Create an outputs.tf
file to output key details like the ALB DNS name.
touch outputs.tf
Edit outputs.tf
:
output "alb_dns_name" {
description = "DNS Name of the Application Load Balancer"
value = module.load_balancing.alb_dns_name
}
5. terraform.tfvars
(Store Variable Values)
This file provides values for the variables defined in variables.tf
. It allows you to customize the configuration without modifying the main code.
Create a terraform.tfvars
file to provide values for the variables.
touch terraform.tfvars
Edit terraform.tfvars
:
region = "us-east-1"
instance_type = "t2.micro"
key_name = "my-key-pair" # Replace with your actual key pair name
vpc_cidr_block = "10.0.0.0/16"
desired_capacity = 1
min_size = 1
max_size = 5
6. Modules
Now, let’s create the child modules for each component of the infrastructure.
Folder Structure
my-terraform-project/
├── main.tf
├── variables.tf
├── outputs.tf
├── terraform.tfvars
├── modules/
│ ├── networking/
│ │ ├── main.tf
│ │ ├── variables.tf
│ │ ├── outputs.tf
│ ├── security/
│ │ ├── main.tf
│ │ ├── variables.tf
│ │ ├── outputs.tf
│ ├── compute/
│ │ ├── main.tf
│ │ ├── variables.tf
│ │ ├── outputs.tf
│ ├── load_balancing/
│ │ ├── main.tf
│ │ ├── variables.tf
│ │ ├── outputs.tf
a. Networking Module
modules/networking/
main.tf
This file defines the networking resources, including the VPC, subnets, internet gateway, and route tables. It creates the foundational network infrastructure.

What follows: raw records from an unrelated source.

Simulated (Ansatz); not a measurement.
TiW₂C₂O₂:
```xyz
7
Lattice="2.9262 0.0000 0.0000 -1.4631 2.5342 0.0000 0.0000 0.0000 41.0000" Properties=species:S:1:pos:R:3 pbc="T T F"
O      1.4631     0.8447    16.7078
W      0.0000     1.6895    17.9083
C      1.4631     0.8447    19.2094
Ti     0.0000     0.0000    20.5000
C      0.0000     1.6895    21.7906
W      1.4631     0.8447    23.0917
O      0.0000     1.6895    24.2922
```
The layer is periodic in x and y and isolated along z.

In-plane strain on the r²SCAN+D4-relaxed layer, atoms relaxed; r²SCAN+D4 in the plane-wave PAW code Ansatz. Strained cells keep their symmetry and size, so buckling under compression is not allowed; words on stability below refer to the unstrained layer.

resource "aws_vpc" "my_vpc" {
cidr_block = var.vpc_cidr_block
tags = {
Name = var.vpc_name
}
}
resource "aws_subnet" "public_subnets" {
for_each = var.public_subnets
vpc_id = aws_vpc.my_vpc.id
cidr_block = each.value.cidr_block
availability_zone = each.key
map_public_ip_on_launch = true
tags = {
Name = "PublicSubnet-${each.key}"
}
}
resource "aws_internet_gateway" "my_igw" {
vpc_id = aws_vpc.my_vpc.id
tags = {
Name = var.igw_name
}
}
resource "aws_route_table" "public_rt" {
vpc_id = aws_vpc.my_vpc.id
route {
cidr_block = "0.0.0.0/0"
gateway_id = aws_internet_gateway.my_igw.id
}
tags = {
Name = var.public_rt_name
}
}
resource "aws_route_table_association" "public_assoc" {
for_each = aws_subnet.public_subnets
subnet_id = each.value.id
route_table_id = aws_route_table.public_rt.id
}
modules/networking/
variables.tf
This file defines the input variables for the networking module, such as the VPC CIDR block and subnet configurations. It ensures the module is reusable and configurable.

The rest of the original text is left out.